Wednesday, August 31, 2011

You Know I Will

It's back. The back to school week. The advertisements, the news stories, the letters, the editorials, the ads, the photos, the films, the ads, the sales, the interviews, the ads, the specials, the feature stories, the meetings, and the resolutions.
A colleague of mine shared his new mantra with me: I will not become emotionally involved. I'm going to try that one. Anyone who knows me will no doubt find that in a few weeks it will change slightly: I will not become emotionally involved...NOT! Some things never change.
Already there is a burgeoning new parents movement to opt out of standardized testing. This time it might gain a bit of traction because as one observer has noted, "parents can't be fired." Amen.
I'll be supervising a handful of beginning teachers and mentoring a couple of first year teachers as well. I've noticed that when I work with novice teachers I'm careful not to get either too emotional or too cynical. I really do believe that there is still joy in teaching no mater what the ill-conceived messengers of school reform think or do. In fact, I'd go so far as to say that there always will be because when the bell rings and the roll is taken, it's still teacher with class. The well-meaning reformers come and go, just like the principals, the superintendents, the "revolutionary new ideas" the cynics, and the insincere. Unfortunately,some of the potentially excellent new teachers go as well. Recent studies show that as many as 50% leave the profession in the first five years.
My role now will chiefly be to insure that those statistics don't ring true. It can be such a lonely existence filled the the worst kind of self-doubt. Funny thing is that even the best, even the most experienced, even the proven, award winning, veteran, most innovative professionals have self-doubt. The testing frenzy feeds on it. But it too will pass. In this age of encroaching technology and lightning communication, those that care will learn the complexity of educating a human being.
If we can bail out our car-makers, our financial institutions, our windswept, flood-soaked cities, our deteriorating infrastructure, then we can fight a war that liberates our teachers and does a better job at providing an equal education for all our kids.

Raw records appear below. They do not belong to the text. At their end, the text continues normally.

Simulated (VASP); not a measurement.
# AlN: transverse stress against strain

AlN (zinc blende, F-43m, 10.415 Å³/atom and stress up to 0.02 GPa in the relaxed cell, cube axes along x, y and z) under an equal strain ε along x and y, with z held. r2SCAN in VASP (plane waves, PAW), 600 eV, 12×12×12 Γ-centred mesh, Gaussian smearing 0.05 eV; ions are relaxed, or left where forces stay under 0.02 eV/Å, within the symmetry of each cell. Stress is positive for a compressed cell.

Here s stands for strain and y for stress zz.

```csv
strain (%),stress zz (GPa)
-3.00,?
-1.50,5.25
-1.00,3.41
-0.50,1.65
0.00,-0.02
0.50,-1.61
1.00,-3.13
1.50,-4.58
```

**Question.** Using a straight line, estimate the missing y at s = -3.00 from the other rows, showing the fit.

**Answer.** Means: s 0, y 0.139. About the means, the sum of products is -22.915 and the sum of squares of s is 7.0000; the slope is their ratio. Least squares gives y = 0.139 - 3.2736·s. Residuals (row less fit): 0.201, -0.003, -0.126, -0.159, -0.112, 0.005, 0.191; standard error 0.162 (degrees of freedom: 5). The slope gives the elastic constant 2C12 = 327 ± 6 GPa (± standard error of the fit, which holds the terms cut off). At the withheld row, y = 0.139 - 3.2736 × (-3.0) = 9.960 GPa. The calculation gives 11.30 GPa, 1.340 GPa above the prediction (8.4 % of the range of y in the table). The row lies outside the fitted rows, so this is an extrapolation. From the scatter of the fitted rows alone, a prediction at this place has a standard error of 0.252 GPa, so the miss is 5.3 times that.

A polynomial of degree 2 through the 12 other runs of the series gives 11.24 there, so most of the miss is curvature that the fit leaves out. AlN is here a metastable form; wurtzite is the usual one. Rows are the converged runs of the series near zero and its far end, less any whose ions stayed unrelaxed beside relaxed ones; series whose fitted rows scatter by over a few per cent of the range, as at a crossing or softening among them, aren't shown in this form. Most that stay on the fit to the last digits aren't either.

So here we are, 57 years beyond Brown v. Board of Education and our schools, for the most part, are just as segregated as the were in 1954. Here we are, having difficulty reaching consensus on what matters most, a standardized test for the most unstandardized entity of all, the human mind. Have we learned nothing? We certainly have learned...a good deal too. We know about learning styles and multiple intelligences. We know that many of the systems and countries we constantly compare ourselves falling short to are trying to do what we do best. Encourage critical thinking, take risks with project based curriculum, reflect on our own practice, read the research, try to enjoy the totality of educating people.
But I will not become emotionally involved...for a few weeks.